6. The learned representative also pointed out that there was no furnishing of inaccurate particulars of income inasmuch as none of the particulars of the transaction or the loss have been found to be incorrect or false and that it was only a difference of opinion with regard to valuation of redemption price of shares which has formed the basis for the Assessing Officer to disallow the Long Term Capital Loss. On this aspect, it has been argued that a difference of opinion on the issue of valuation is a debatable issue and would not justify levy of penalty u/s 271(1)(c) of the Act; and, in particular, reliance has been placed on the judgment of the Hon’ble Supreme Court in the case of Dilip N. Shroff (supra) in this regard.

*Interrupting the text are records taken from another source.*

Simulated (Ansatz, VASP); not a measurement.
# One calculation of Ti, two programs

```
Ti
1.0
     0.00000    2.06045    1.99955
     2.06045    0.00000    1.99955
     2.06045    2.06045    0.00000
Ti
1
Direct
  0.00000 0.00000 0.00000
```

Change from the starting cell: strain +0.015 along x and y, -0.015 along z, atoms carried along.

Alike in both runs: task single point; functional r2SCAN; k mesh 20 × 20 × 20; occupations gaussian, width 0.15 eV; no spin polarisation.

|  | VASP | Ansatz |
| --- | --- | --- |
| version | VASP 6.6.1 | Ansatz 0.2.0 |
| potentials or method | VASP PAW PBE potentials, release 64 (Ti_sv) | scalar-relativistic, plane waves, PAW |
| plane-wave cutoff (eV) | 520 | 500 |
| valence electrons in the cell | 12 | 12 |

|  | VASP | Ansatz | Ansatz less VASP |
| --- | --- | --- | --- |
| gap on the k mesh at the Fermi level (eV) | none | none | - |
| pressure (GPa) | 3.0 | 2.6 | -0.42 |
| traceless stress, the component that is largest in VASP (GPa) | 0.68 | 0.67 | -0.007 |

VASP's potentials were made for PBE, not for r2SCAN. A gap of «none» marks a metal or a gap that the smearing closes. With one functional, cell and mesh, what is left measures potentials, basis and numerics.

7. On the other hand, the ld.CIT-DR appearing for the Revenue has defended the action of the income-tax authorities and pointed out that the loss was disallowed by the Assessing Officer noticing that the shares were purchased at a premium whereas the redemption price was agreed at a discount. The ld. CIT-DR contended that the basis for arriving at the redemption price has not been justified by the assessee and, therefore, the genuineness of the transaction was rejected by the income-tax authorities. It was, therefore, contended that under these circumstances the levy of penalty u/s 271(1)(c)of the Act is quite justified. With regard to the plea of assessee that notice issued u/s 274 r.w.s 271(1)(c) of the Act was legally untenable, the ld. CIT-DR pointed out that in the assessment order itself the Assessing Officer in para 4 has recorded that the penalty u/s 271(1)(c) of the Act was initiated for furnishing of inaccurate particulars of income. It was, therefore, contended that the assessment order itself shows due application of mind by the Assessing Officer for initiation of proceedings u/s 271(1)(c) of the Act and that the notice issued u/s 274 r.w.s. 271(1)(c) of the Act dated 10.12.2010 cannot be solely examined to see whether the Assessing Officer has duly applied his mind to the initiation of proceedings u/s 271(1)(c) of the Act. The ld. CIT-DR has also referred to the observations of the CIT(A) in para 2.12 of his order wherein the tenability and the bona fide of the explanation rendered by the assessee have been rejected. It was, therefore, contended that the penalty has been rightly levied u/s 271(1)(c) of the Act in the present case.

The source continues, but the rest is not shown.